I have recently had a query sent to me by a colleague working in an all age special school who have just decided to move over to an Informal, Semi-Formal, Formal Curriculum model, and it struck me that the issues raised relating to the time devoted to Literacy and Numeracy and their relative importance, might be of interest to Equals’ members. The teacher’s questions are in italics followed by my suggestions.
My main concern is for the ASD pupils who have reading/math levels that are old L1. How do you suggest that we support those pupils in the lessons to ensure that they do not lose those skills? Do we teach them a formal curriculum for those subjects? I am concerned that if we don’t continue to teach them those core subjects using the formal curriculum, then they will lose those skills!
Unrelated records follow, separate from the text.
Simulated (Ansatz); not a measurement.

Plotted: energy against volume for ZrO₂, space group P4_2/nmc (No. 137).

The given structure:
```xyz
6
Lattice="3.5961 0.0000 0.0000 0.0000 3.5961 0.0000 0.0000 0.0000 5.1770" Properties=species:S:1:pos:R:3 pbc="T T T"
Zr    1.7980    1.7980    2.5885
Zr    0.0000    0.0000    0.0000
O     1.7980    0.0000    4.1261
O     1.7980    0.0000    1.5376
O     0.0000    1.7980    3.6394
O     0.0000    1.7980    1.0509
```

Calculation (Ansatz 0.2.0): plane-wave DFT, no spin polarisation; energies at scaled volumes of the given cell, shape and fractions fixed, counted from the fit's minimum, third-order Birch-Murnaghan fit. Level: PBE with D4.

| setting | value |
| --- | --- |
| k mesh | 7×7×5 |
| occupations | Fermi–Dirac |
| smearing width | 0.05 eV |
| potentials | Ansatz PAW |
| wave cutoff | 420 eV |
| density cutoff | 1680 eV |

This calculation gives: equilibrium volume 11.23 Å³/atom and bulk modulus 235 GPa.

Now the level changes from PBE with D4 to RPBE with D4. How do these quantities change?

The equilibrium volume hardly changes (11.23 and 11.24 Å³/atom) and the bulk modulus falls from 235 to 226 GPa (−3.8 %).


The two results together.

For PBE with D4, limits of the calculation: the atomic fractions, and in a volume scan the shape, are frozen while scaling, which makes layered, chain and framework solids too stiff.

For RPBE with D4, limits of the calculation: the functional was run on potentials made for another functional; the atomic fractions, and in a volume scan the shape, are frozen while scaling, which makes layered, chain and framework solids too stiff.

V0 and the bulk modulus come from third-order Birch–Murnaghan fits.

I’m afraid there is not a definitive answer, since the degree to which you run with a formal/semi-formal combination and how much of either you put into an individual’s timetable will very much depends on a number of factors; these being
- Current ability levels
- Potential to get up towards level 4 (old money)
- Interest of the individual learner
1. Age – I would be more inclined towards the formal curriculum model the younger the learner is and by extension, less inclined the older the learner is. Generally speaking, if the learner hasn’t got number by the time they’re 8 or 9 and certainly by the time they’re 11, they’re probably not going to get it to a level that will help.
Learners MUST have an abstract understanding of the relationship between every number and every other number if they’re going to have a chance of being numerate, otherwise it just tends to be learning by rote. Rote learning also of course, comes in to reading, and again, learners really need to understand that words themselves are merely abstract symbols representing ideas that are put together to form ever more complex thoughts. The ability to read, so often apparent in learners with ASD, does not signify understanding, otherwise I would be able to understand Stephen Hawking’s A Brief History of Time, which I can’t. I can read the words, but have no idea what they mean!
The thing about such rote abilities is that they open teachers up to dilemmas of difference – do I carry on teaching literacy and numeracy in the hope that the learner eventually gets it or do I follow a different model knowing that the learner can and will succeed at that? Unfortunately there is no right answer, but I’m not certain that you will be able to do justice to both because both will take up SO much time.
2. Current ability and levels and 3. Potential can be more or less taken together, because both numeracy and especially literacy only really start to make sense from a position of positively helping with ordering and living our lives – that is, helping us to make sense of the very complex world around us – when we get to around level 4 of the National Curriculum, a position achieved by most neuro-typical 10 year olds by the time they leave primary school. If children haven’t already or are not going to (in your and others’ professional opinion) get to those dizzy heights, there doesn’t seem to be much point in spending large amounts of time pursuing the ambition. You may however, spend small amounts of time doing it, and how large or small will be decided by how much this additional work impinges on their making progress within the semi-formal curriculum.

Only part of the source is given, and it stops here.